Obama is on the warpath about equality; this ultimately may be something like a mid-life crisis, as Barry O. tries to prove to his early supporters that he’s still “cool” after years of drone warfare — but it is at least leftoid, and worth considering a little bit. Verso had a book from Negri out a couple of years ago called Political Descartes, a hatchet job on “possessive individualism” as a result of the familiar externalist litanies. But what if there really was more to political equality than meets the philosophical eye?

“I have never understood the passion for equality”, said Peirce’s friend Oliver Wendell Holmes. Yet waves upon waves of metaphysical anti-individualism have done little to disturb the importance of droits de l’homme, even if Simon Blackburn takes it as ‘obvious’ that some people have the worth of others many times over. Perhaps pragmatism was a first inkling of something that appeared full-blown in Chomsky’s theoretical writings, the idea that the equality of abilities among human beings is, roughly, empirically verified by enlightened measures.

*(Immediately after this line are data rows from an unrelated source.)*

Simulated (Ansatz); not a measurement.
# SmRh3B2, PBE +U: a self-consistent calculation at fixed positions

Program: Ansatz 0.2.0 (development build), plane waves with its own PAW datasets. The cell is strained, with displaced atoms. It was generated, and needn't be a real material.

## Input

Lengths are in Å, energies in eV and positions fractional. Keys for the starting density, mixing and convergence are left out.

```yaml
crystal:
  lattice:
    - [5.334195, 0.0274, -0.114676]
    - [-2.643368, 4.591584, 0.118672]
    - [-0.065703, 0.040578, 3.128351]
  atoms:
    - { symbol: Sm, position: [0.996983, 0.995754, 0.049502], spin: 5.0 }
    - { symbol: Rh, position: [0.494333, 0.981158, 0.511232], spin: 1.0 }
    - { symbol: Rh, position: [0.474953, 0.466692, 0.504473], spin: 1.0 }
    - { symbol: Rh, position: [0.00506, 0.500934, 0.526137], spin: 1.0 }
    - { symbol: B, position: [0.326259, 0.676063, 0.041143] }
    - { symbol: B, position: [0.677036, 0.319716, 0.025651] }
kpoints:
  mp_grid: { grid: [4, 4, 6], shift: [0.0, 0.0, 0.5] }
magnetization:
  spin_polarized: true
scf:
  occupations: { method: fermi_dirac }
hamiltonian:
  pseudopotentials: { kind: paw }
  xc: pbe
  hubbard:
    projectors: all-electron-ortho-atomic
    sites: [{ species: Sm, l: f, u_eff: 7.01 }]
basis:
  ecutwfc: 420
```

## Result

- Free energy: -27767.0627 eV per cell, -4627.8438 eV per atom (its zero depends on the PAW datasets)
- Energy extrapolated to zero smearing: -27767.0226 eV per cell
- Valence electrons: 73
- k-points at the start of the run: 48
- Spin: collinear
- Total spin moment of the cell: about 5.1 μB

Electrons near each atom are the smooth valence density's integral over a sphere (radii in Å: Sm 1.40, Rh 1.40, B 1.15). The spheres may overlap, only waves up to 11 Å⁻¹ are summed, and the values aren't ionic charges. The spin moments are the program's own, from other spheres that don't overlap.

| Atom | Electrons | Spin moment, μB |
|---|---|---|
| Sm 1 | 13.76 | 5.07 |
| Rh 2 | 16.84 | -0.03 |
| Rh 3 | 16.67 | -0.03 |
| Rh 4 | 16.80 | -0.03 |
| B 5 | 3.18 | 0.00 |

In a surprisingly comic line, Adorno doubted that running a trust was ultimately more complicated than reading a meter; and perhaps once the still-existing left gets over a Deleuzist fascination with flows and flesh and all that rhizomatic jazz the early-modern era will appear like something more than a time when “the rich were so mean” — the structures of capitalism yield political equality as a matter of something more than ‘onto-theology’, more than denatured Christianity, but rather as a corollary of modern praxis.